Last Updated: 3/19/2026
Fault Tolerance
Feldera provides fault tolerance capabilities that allow pipelines to recover from failures without data loss or duplication. When enabled, a pipeline can gracefully restart from the exact point of an abrupt shutdown or crash, picking up where it left off.
Fault Tolerance Models
Feldera supports two fault tolerance models that provide different guarantees:
Exactly-Once
The exactly_once model ensures that each record is output exactly once, even in the presence of failures. Crashes do not drop or duplicate input or output.
{
"fault_tolerance": {
"model": "exactly_once"
}
}This is the default model when fault tolerance is enabled and provides the strongest consistency guarantees.
At-Least-Once
The at_least_once model ensures that each record is output at least once. Crashes may duplicate output, but no input or output is dropped.
{
"fault_tolerance": {
"model": "at_least_once"
}
}This model has slightly lower overhead than exactly-once but may produce duplicate outputs after recovery.
Disabling Fault Tolerance
To disable fault tolerance entirely, set the model to "none" or omit the fault_tolerance configuration:
{
"fault_tolerance": {
"model": "none"
}
}Checkpointing
Checkpoints are snapshots of pipeline state that enable recovery after failures. Feldera supports both automatic periodic checkpointing and manual on-demand checkpoints.
Automatic Checkpointing
Configure automatic checkpointing with the checkpoint_interval_secs parameter:
{
"fault_tolerance": {
"model": "exactly_once",
"checkpoint_interval_secs": 60
}
}The pipeline creates checkpoints at the specified interval (default: 60 seconds, range: 1β3600 seconds). Set to null to disable periodic checkpointing:
{
"fault_tolerance": {
"model": "exactly_once",
"checkpoint_interval_secs": null
}
}Manual Checkpointing
Create checkpoints on demand using the API or Python SDK:
# Create a checkpoint and return immediately
seq = pipeline.checkpoint()
# Create a checkpoint and wait for completion
seq = pipeline.checkpoint(wait=True, timeout_s=300)The checkpoint sequence number is returned and can be used to check checkpoint status:
from feldera import CheckpointStatus
status = pipeline.checkpoint_status(seq)
if status == CheckpointStatus.Success:
print(f"Checkpoint {seq} completed successfully")
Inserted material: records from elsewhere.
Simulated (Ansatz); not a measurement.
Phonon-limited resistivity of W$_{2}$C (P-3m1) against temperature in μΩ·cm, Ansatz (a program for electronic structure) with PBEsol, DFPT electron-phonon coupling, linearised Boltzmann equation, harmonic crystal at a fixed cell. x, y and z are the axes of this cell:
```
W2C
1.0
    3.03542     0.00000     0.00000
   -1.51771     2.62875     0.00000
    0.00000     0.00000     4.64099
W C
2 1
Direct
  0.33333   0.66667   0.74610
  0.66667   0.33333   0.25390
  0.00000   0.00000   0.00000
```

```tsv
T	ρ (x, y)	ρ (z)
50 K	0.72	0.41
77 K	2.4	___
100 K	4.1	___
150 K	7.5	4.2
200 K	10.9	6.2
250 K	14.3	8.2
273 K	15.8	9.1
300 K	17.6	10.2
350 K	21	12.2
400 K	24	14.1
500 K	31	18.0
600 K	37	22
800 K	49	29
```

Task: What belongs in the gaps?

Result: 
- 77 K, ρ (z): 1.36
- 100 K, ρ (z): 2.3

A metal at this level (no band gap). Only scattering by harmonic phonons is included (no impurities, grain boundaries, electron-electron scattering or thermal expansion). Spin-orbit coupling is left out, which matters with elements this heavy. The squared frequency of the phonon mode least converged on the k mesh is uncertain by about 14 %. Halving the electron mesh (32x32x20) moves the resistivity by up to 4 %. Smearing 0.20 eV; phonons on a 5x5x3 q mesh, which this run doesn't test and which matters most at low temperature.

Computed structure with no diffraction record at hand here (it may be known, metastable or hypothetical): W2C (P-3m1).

elif status == CheckpointStatus.Failure:
print(f"Checkpoint {seq} failed: {status.get_error()}")Checkpoint statuses:
Successβ Checkpoint completed successfullyFailureβ Checkpoint failed (includes error message)InProgressβ Checkpoint is still being createdUnknownβ Checkpoint sequence number is unknown or too old
Storage Requirements
Fault tolerance requires storage to be enabled in the pipeline configuration. The storage backend is used to persist checkpoints and logs:
{
"storage": {
"backend": {
"name": "default"
}
},
"storage_config": {
"path": "/data/pipeline-state"
},
"fault_tolerance": {
"model": "exactly_once",
"checkpoint_interval_secs": 60
}
}The storage_config.path directory stores:
- Checkpoints β Snapshots of pipeline state
- Logs β Write-ahead logs for recovery
- Metadata β Checkpoint metadata and recovery information
Recovery Process
When a pipeline with fault tolerance enabled restarts after a failure, it goes through the following recovery process:
- Bootstrapping β The pipeline loads the most recent successful checkpoint from storage
- Replaying β The pipeline replays logged inputs that were received after the checkpoint
- Running β The pipeline resumes normal operation
This process ensures that no inputs are lost and outputs are consistent with the configured fault tolerance model.
Bootstrap Policies
Control how the pipeline handles bootstrapping with the bootstrap_policy parameter:
from feldera import BootstrapPolicy
# Automatically bootstrap (default)
pipeline.start(bootstrap_policy=BootstrapPolicy.ALLOW)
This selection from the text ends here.